One of my all time favourite songs is ‘Annie’s Song’ by John Denver.

2.
When I was 9, I came third in an ‘Erin Soup’ writing competition. The subject was ‘knitting’. I got an ‘Erin Soup’ t-shirt.

3.
I wrote to Trevor Eve when I was 12 (when he still had his Shoestring 'tache), and asked for a signed photograph, to which he kindly obliged. I had a meeting with his production company recently: ah, the circle of life… Didn’t meet him though.

4.
Fresh 'off the boat' (I flew, really) from Ireland in 1994, I got a temp job at Channel 4 and for my first day, I wore a suit, for which I’m still teased about, like, 13 years later…

5.
I did a Secretarial Course when I was 17 and learned to type, which is still one of the most useful things I’ve ever done.

13 comments:

Lucy said...

I did a secretarial course too Danny! Buy I'm lamer than you cos even though I did one, I can still only manage 48 words a minute.

Lucy said...

And I'm also the typo queen. That should be "but" not "buy".

potdoll said...

I bet you looked very nice in your suit Danny. x

Anonymous said...

Just like to run this plot line past you. It's about a prisoner on death row. He is due to go to the chair in mid October but he gets a stay of execution and a retrial at the end of the month. At his retrial they reach a verdict but they refuse to tell him. Then just when he thinks he's going to get an answer the whole process starts again. The film closes on him running naked covered in cooking oil (from the prison kitchens) trying to avoid the guards, his mind having finally gone. What do you think? KYLE ALEXANDER

Anonymous said...

Just when he's about to be caught, he slips through their gasp (all that cooking oil), dives through a window into a field full of peonies and wanders off into the sunset to commit another (literary) crime, probably for Channel 4's pilot scheme. So they execute someone else.
Fade Out.

JB

Frying Pan Prods said...

Out of the Frying Pan
and
Into the Fire (the spin off) are already in late stage devlopment - I'm afraid

Anonymous said...

There's a poster on Dom's blog who says he heard he was through yesterday. I'm assuming therefore that the fat Diva is at the very on least on stage and clearing her throat.
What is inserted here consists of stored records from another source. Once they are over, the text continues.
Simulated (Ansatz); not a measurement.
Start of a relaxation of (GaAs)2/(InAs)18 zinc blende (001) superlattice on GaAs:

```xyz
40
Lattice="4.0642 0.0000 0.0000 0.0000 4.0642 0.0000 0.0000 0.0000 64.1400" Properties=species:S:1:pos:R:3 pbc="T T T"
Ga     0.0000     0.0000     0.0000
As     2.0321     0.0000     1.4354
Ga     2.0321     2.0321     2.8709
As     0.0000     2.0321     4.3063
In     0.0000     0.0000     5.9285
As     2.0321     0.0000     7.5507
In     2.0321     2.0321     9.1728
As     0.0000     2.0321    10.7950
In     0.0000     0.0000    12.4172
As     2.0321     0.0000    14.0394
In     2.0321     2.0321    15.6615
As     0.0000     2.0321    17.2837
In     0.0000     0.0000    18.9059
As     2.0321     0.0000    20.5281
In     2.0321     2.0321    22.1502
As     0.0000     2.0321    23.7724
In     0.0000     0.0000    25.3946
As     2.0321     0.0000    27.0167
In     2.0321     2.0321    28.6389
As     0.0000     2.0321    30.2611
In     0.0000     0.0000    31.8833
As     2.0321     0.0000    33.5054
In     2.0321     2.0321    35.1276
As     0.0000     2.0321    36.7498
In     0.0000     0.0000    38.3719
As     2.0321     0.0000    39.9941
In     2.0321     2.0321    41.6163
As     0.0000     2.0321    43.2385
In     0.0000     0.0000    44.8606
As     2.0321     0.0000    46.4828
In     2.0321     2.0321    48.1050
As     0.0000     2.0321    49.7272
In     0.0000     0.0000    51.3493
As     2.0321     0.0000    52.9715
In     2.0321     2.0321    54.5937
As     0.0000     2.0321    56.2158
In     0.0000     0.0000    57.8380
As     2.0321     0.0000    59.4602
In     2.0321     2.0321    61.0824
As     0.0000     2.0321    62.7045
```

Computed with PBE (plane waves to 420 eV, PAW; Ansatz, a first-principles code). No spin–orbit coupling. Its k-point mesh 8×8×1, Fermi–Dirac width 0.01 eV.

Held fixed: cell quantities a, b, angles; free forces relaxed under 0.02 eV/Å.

All and any updates, good or bad, gratefully received!

fat lady said...

listen....

mattowski said...

Hi

That was me who left the comment on Dom's blog. I received my e-mail yesterday morning telling me I was through to the second round and asking for my full script. I was absolutely amazed to tell the truth. I'm hoping that there are more finalists within the writers blog community - good luck everyone!

Cheers
Stephen

Liz Holliday said...

A friend (one I didn't even realise had entered) just emailed to say he's through.

Anonymous said...

I'm out by the looks of it. I can see why, which is a good thing. I would've been worried if it had gone through to the next round because the story doesn't quite flow in the first 10 pages.

I did do a rewrite last month, and it works much better now.

Congrats to the people who got through.

Anonymous said...

I'm afraid our fellon was executed by lethal rejection at 9:54 AM friday the 9th Nov 2007. No flowers. Donations to Al Anon. KYLE ALEXANDER

Piers said...

So can we see a picture of you in the suit then?